Mayor Michelle Wu has announced a Green New Deal program to renovate existing school buildings and construct new ones, pledging $2 billion in capital expenditures.
Surrounded by Boston Public Schools and city officials, Wu said the city’s new approach to school building construction and repair — led by an inter-agency collaboration between Boston Public Schools and the city’s Operations cabinet — would be more equitable and transparent than past efforts. Wu said the city’s planning processes will bring students, families and teachers to the table, and that the city will maintain a public dashboard monitoring the maintenance needs of each of the district’s 125 buildings as well as progress on repairs.

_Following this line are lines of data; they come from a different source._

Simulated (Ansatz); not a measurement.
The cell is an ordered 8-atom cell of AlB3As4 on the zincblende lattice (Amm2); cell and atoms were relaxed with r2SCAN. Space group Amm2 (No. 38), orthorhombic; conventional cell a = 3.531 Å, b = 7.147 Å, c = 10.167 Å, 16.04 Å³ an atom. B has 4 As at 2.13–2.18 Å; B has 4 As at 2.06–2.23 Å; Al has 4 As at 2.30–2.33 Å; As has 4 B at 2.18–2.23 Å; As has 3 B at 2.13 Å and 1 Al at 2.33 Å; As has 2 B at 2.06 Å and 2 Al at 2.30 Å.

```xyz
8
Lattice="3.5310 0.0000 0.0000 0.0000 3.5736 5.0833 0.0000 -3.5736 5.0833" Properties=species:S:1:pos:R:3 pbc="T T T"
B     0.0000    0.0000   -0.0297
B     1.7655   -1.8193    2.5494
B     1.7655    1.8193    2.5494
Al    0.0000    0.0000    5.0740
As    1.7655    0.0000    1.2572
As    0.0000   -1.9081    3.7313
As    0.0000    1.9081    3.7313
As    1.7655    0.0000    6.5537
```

“The Green New Deal for Boston Public Schools is a pledge to listen to and rebuild trust with our communities,” Wu said in a statement sent to news media. “This is a new, all-hands-on deck approach, with new financial resources, planning tools, and staff capacity to deliver urgent improvements to our school buildings.
Wu’s plan expands the $1 billion BuildBPS plan former Mayor Martin Walsh launched in 2015, doubling the investment.
“These improvements are long overdue, decades overdue in many cases, and we are often seeing the consequence of deferred maintenance,” Wu said. “Our young people see that every day in the feelings they have when they enter buildings, where you can see water stains on the ceiling tiles or shades that don’t work properly or windows that are a little sticky to open. And we’re seeing that that has built and reinforces mistrust between the city and the community.”
The announcement was held in front of the McKinley Elementary School in the South End, a school that serves a low-income student population, 98% of whom have disabilities. The location of the announcement underscores what Wu says is the city’s commitment to an equitable approach to school building projects.
“We are committed to rebuilding that trust by getting these projects done right in partnership with communities because of the ambitious work ahead of us,” she said.
In 2016, BPS officials informed parents and teachers at the McKinley that the district planned to demolish their 90 Warren Avenue building and construct a new building for the Josiah Quincy Upper School.
BPS officials had not yet identified a site for the relocation of the McKinley at the time of the announcement.
According to the new data dashboard, BPS has committed $175,000 in the current fiscal year for a design study for McKinley Elementary and two other McKinley School buildings to determine their needs.
The McKinley study is part of the first phase of the Green New Deal plan, which also includes 14 building projects, including renovations at Madison Park Vocational Technical High School, the Blackstone Elementary School, the Martin Luther King K-8, the Community Academy of Science and Health, a new home for the Horace Mann School, a new school at the soon-to-close Jackson/Mann campus, a new high school at the former West Roxbury Education Complex and the addition of pre-K classrooms at six schools in Roxbury and Dorchester.
“This work will touch every single BPS school building,” Wu said.
Boston’s Chief of Operations, Dion Irish, said the city plans to draw on Massachusetts School Building Authority grants, which typically cover at least half the costs of new building construction or major renovation projects.
Wu described the planning process as integral to her administration’s goals to reduce greenhouse emissions.
“Now is the time for bold, decisive action,” she said. “We must implement a Green New Deal and Boston must lead the way. To do so, we are engaged in every part of our city government and city infrastructure.”
Also joining Wu in the announcement was outgoing BPS Superintendent Brenda Cassellius, who said that when she made tour of all BPS school buildings after taking office in 2019, the poor conditions in the McKinley brought her to tears.
“This is an opportunity today to put a down payment on those promises that the city of Boston is making to our children of Boston, and they deserve nothing less,” she said.